Two-dimensional data is the most commonly used form of information representation by humans. In 1970, Edgar F. Codd first introduced how to efficiently use two-dimensional data to represent transactions, laying the foundation for modern databases.
The core of this theory is: normalization.
Let’s demonstrate how database normalization helps us build a better two-dimensional data model through an example.
1 Scenario
We have a system that tracks students registering for courses at a technical institute. Each student has a unique ID, and each course has a unique course number, course name, and instructor. We need to design a normalized database structure.
Initial Unnormalized Data
Suppose we have a table where each student can register for multiple courses, but the course information and instructor names are stored in a single field:
| Student ID | Student Name | Courses | Instructors |
|---|---|---|---|
| 1 | John Smith | Mathematics, Physics | Dr. Brown, Dr. Green |
| 2 | Emily Davis | Mathematics | Dr. Brown |
| 3 | Michael Lee | Chemistry | Dr. White |
| 4 | Sarah Wilson | Mathematics, Chemistry | Dr. Brown, Dr. White |
Problems with this structure :
- Redundancy: Both course names and instructor names are repeated.

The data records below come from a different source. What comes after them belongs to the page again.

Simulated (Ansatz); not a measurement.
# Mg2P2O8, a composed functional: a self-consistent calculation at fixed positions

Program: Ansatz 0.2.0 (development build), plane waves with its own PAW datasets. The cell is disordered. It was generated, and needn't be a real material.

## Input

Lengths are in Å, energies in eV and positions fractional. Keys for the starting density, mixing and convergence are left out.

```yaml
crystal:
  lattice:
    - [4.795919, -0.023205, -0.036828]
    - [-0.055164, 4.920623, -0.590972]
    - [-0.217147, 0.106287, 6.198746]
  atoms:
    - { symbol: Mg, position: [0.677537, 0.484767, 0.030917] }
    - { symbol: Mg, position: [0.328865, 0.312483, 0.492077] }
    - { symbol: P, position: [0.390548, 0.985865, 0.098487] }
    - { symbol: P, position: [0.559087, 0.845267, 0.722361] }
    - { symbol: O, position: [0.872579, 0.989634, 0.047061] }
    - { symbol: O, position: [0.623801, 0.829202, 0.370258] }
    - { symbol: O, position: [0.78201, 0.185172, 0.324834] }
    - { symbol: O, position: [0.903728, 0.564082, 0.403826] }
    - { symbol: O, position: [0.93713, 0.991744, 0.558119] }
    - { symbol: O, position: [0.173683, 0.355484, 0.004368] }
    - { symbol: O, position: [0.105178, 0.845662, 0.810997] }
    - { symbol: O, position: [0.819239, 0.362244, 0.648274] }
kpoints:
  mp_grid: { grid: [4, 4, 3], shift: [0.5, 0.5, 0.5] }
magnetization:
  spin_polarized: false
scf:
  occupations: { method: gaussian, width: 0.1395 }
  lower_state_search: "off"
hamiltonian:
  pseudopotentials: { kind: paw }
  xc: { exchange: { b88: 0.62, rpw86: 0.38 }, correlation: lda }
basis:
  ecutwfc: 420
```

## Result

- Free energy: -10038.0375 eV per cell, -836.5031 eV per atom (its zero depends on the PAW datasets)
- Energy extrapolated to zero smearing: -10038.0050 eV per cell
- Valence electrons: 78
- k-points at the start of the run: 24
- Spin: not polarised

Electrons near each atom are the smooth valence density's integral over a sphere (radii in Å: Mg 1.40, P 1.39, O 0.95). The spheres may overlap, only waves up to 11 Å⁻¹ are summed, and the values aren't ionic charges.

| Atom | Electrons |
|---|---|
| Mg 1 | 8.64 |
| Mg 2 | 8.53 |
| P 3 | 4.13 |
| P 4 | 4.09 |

- Data integrity: If an instructor changes their name, we would have to manually update multiple records.
- Querying issues: Retrieving specific data (like a list of students in a particular course) would be inefficient due to the combined fields.
1.1 First Normal Form (1NF)
To meet the 1NF requirements, we must ensure each field contains only atomic (indivisible) values. We would split the multi-valued fields into separate rows:
| Student ID | Student Name | Course ID | Course Name | Instructor Name |
|---|---|---|---|---|
| 1 | John Smith | 101 | Mathematics | Dr. Brown |
| 1 | John Smith | 102 | Physics | Dr. Green |
| 2 | Emily Davis | 101 | Mathematics | Dr. Brown |
| 3 | Michael Lee | 103 | Chemistry | Dr. White |
| 4 | Sarah Wilson | 101 | Mathematics | Dr. Brown |
| 4 | Sarah Wilson | 103 | Chemistry | Dr. White |
1.2 Second Normal Form (2NF) & Third Normal Form (3NF)
Second Normal Form (2NF) requirement: A table is in 2NF if it is already in 1NF and every non-primary key attribute is fully dependent on the entire primary key (in the case of a composite primary key, it must depend on all parts of the key):
- In the original table, the primary key is the combination of Student ID and Course ID.
- Issue: The non-primary key attribute Student Name only depends on Student ID and not on the entire composite primary key. This is called a partial dependency, which violates 2NF because Student Name is not dependent on the whole key (Student ID + Course ID), just on a part of it (Student ID).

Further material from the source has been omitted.